School of Computer Science, University of Birmingham, UK
Thursday, June 8, 2017, 15:30 - 16:30
Building 101, Lecture Room C
Thursday, June 8, 2017, 13:30 - 14:30
Host: Bruce Miller
Abstract: Data is everywhere and its communication and understanding is an important pre-requisite for the full participation of individuals in the information age. Good data visualisation is commonly used to great effect for the sighted world, but are practically useless to a blind audience. Blind people, but also people with other visual and print impairments, are at risk of being left behind if efforts are not made to improve the access to information that is not traditionally conveyed in text, whether that text be accessed in braille, audio, or a computer's screen reading software.
Our work aims to provide an accessible way for visually impaired users to easily, efficiently, and most importantly accurately, explore and query the data contained in diagrams such as bar charts, box plots, time series, and many more. We employ the statistical software environment R not only as a means to generate accessible diagrams, but also as a way for blind users to directly interact with data in the same way as their sighted peers by supporting immediate data visualisation via screen reading and interactive exploration. This empowers blind users to not just be passive consumers but to become active creators of diagrams.
This work is in parts joint work with Jonathan Godfrey from Massey University, New Zealand.
Bio: Volker Sorge is a Reader in Scientific Document Analysis at the School of Computer Science, University of Birmingham, UK. With his research group he is working primarily on mathematical document analysis, diagram recognition and handwriting recognition. As part of this work he has been concentrating on making scientific content accessible and is currently working on assistive technology for STEM subjects with the start-up company Progressive Accessibility Solutions (progressiveaccess.com).

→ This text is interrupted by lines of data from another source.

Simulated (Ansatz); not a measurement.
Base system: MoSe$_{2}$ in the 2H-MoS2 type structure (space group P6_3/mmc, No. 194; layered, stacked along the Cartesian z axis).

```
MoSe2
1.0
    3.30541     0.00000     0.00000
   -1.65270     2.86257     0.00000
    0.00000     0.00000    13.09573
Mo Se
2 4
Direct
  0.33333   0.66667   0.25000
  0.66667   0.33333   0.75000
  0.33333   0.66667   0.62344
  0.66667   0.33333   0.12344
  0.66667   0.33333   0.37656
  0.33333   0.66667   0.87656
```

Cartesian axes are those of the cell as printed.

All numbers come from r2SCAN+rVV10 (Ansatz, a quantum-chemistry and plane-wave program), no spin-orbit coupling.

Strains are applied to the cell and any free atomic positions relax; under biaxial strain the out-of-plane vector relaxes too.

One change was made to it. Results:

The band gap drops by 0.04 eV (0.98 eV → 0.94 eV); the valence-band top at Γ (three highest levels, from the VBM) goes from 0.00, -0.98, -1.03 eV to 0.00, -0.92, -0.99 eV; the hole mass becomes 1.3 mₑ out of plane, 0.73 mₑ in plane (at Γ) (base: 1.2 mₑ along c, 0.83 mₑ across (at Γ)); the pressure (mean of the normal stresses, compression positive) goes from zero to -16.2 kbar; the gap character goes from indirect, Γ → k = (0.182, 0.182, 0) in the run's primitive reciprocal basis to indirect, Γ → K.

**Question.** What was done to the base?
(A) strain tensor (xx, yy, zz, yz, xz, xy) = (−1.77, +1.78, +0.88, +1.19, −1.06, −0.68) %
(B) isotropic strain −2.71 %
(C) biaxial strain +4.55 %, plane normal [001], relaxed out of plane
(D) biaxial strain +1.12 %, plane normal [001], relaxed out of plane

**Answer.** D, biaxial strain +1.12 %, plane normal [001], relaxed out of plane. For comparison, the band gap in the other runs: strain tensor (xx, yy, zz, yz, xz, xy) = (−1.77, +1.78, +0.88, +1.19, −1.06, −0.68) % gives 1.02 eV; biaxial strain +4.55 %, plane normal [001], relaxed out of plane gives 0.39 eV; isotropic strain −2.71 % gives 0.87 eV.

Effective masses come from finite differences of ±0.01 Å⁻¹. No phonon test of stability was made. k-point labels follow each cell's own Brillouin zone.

His work includes integration of maths accessibility support into web content, as a Visiting Scientist with Google and as a consultant for the American Mathematics Society on the MathJax project. Most recently, he is exploiting image recognition technology to generate web accessible STEM diagrams. For their work on accessible chemical diagrams Volker and his co-authors won the ACM Press best paper award in 2015 at the Web For All conference.